Peep Show (2003–2015)
7/10
Often brilliant and always cringe-inducing British sitcom
20 April 2024
Warning: Spoilers
I'd like to give more than a 7/10 but once you start reading the senseless praise visited upon Peep Show by other viewers then it simply becomes impossible not to correct downwards.

Was it 9-seasons of Peep Show, or were there more? It feels like there were more. It seemed to go on forever, like an American sitcom. I even wrote 'seasons' above, when traditionally British sitcoms offer series, not seasons, fewer writers and fewer episodes. The upside is that the writing is tighter and the show doesn't outstay its welcome, unlike literally all US sitcoms which just keep slogging away until everyone on every side of the camera is exhausted. It's interesting to note that a US version of Peep Show keeps getting tried and keeps failing to materialise, in the great tradition of US remakes of British material.

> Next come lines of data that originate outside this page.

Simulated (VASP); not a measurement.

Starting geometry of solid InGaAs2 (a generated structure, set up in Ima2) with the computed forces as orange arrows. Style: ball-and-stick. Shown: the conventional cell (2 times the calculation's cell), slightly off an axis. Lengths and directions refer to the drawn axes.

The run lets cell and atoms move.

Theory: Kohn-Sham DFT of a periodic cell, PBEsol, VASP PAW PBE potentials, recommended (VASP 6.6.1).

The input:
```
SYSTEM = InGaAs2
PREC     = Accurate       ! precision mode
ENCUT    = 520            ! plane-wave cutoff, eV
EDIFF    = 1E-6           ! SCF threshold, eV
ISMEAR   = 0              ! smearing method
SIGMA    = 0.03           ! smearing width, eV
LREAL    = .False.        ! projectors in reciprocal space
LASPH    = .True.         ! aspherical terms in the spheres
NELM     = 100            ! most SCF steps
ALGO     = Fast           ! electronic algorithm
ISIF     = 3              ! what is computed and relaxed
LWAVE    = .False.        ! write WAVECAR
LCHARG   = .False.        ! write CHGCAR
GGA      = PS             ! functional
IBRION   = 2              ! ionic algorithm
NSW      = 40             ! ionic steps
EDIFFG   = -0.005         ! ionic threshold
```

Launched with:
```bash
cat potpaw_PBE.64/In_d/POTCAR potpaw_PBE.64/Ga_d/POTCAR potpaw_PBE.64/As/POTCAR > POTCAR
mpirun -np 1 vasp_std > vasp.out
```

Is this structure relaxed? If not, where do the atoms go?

Peep Show, as you no doubt know, is a sitcom about two college roommates who wind-up living together as they're pushing 30, Mark a prematurely middle-aged fusspot, Jeremy an eternal teenage with a modicum of laidback charm to offset his laziness. This set-up is not remotely original. It is the odd couple situation, and it's most obvious antecedent is the BBC/ITV comedy, Men Behaving Badly.

However, Peep Show goes way beyong Men Behaving Badly, adopting a more confrontational style with its POV subjective camera and also the deployment of interior monologue for the two main characters. Much of the humour derives from what is thought, not what is said, and the dichotomy between private wishes and external actions is beautifully exploited by the excellent writing. The leading players, Mitchell & Webb, were a comedy duo taken-up to play these roles, and they also had an amusing sketch show on BBC TV during the run. And what a long run.

My estimate? Seasons 3-6 are the best of it.

The thing is, US shows that go on and on and on, they tend to offer the devoted (addicted) viewers some kind of pay-off, such as a happy or at least optimistic ending. Comedy, like any form of expression, has to be relatable, and that includes to our eternal need for hope. Peep Show, which is dark and very cringeworthy, especially in its early years, offers its two resident idiots no hope of escape. Correction, it teases them (and us, since we're invited to identify with them) with the possibility of a fresh start, redemption, and then wilfully pulls the rug out and dumps them (us) back on their bottoms. After twelve years of service, that is a little too much to bear. It feeds in to a problem with the show's comedy, which was also a trend of the time, the problem of mean-spiritedness. Peep Show is, deep down, a mean little show. It's very funny, but in a very cruel way. Peep Show was famously endorsed by the great figurehead of mean comedy, Ricky Gervais. That tells you something about it.

You could say that, in a way, it's fundamentally unlovable, insofar as the characters, relatable as they often are, remain too determinedly foolish and self destructive to be lovable. And maybe the interior monologue is key to why they are so unlovable, because we cannot hear the private thoughts of others and honestly we shouldn't because we'd go mad. Just look what social media (all that unnecessary, self-absorbed venting) has done to the younger 'gens'. Widespread mental illness, even psychosis.

Peep Show is something from which you can learn, but seeing as the characters do not learn, in the end, you must part company with them. If you don't you'll get sick.